Mills spoke with Amanda’s father Jon Lindhout, of Sylvan Lake on Monday morning and updated him on the efforts Foreign Affairs and International Trade Canada is making on behalf of his daughter, who was abducted at gunpoint in Somalia on Saturday. An Australian colleague and Somalian driver and two guards were also kidnapped.
Mills, a former teacher who once taught Jon Lindhout, said he is doing as well as can be expected.
“I think he’s really happy that everyone is involved,” said Mills. “It’s pretty tough. I have kids and I know what I would be like if it was me.”
Mills has been in contact with Foreign Affairs Minister David Emerson’s and the department staff handling the Lindhout case. Mills is confident everything possible is being done to seek the former Red Deer-area woman’s release.
“Certainly things are happening and the foreign office is 100 per cent engaged, right from the minister on down.”

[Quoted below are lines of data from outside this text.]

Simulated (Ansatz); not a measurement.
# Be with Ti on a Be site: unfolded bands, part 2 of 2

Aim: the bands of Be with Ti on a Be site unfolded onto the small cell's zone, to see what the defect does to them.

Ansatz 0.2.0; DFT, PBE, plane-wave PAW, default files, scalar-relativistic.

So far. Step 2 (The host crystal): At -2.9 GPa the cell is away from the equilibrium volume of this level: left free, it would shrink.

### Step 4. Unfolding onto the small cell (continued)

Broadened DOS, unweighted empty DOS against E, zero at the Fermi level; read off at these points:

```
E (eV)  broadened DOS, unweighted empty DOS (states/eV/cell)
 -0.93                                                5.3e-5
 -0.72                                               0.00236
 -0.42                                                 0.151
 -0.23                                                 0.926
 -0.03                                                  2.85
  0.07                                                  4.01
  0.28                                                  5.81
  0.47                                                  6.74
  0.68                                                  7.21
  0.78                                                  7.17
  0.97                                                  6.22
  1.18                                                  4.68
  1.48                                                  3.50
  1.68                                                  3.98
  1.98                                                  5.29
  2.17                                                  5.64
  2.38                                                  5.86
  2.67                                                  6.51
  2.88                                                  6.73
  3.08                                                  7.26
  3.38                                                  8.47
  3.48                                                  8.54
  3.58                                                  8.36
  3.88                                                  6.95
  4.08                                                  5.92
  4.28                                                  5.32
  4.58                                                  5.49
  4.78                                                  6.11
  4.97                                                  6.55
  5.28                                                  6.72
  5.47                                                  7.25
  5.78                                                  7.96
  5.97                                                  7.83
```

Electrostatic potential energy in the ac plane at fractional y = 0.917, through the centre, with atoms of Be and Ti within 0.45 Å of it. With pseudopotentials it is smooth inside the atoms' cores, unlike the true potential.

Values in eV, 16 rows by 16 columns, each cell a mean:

Mills said privacy issues limit how much he can say about Lindhout, and family members have been advised not to speak with the media. Lindhout, 27, has a number of relatives in the Red Deer area. Her mother Lorinda Stewart lives in British Columbia.
“I think the critical time is the next 24 hours. I think it’s critical we do what the officials say.
“It’s pretty delicate. Obviously, we don’t want to do anything to jeopardize that.”
Lindhout is a freelance journalist who has spent most of the year reporting from Baghdad and began filing weekly columns to the Red Deer Advocate in March. She only recently journeyed to Mogadishu to report on that country’s ongoing unrest and refugee crisis.
Her group was abducted while travelling to Elasha, about 20 km south of Mogadishu, to do a story on those left homeless by ongoing conflict in the area.
A Foreign Affairs spokesperson e-mailed the Advocate on Monday saying there was no new information available.
In Somalia, the secretary general of the National Union of Somali Journalists said in a Monday e-mail that the abductors had not made any contact with family, the journalists’ hotel or the union.
The union has contacted police of the transitional government, and local militia groups such as the Militias of Union of Islamic Courts, Al-Shabaab Islmaic group and others in the region and all have denied any involvement.
“But we believe that regional militias of lower Shabelle region are the ones behind the abductions because they are the ones who are controlling the area (where) the journalists were abducted and they abducted the journalists for financial purposes,” says the e-mail from Omar Faruk Osman to a Canadian representative with the International Federation of Journalists.
The same militia group kidnapped two Italian humanitarian aid workers, who were later ransomed for US$1 million, says Osman. The Italian government has denied paying a ransom.
The aid workers were released in early August after being abducted in May. Several other foreigners were abducted in April and May and their whereabouts reportedly remain unknown.
In a statement on its website, the journalists union condemns the latest abductions. “We are appalled by this cruel abduction of journalists and call for the immediate release of our colleagues, who are being held captive because of their noble work for Somali people,” says the statement.
Well-wishers are already flocking to Facebook groups dedicated to Lindhout. The “Let’s pray for a safe return for Amanda Lindhout” site had attracted more than 800 members by Monday afternoon and was growing rapidly. Another group had more than 170.
Many offered prayers for Lindhout’s safe return and one person even composed a poem about her.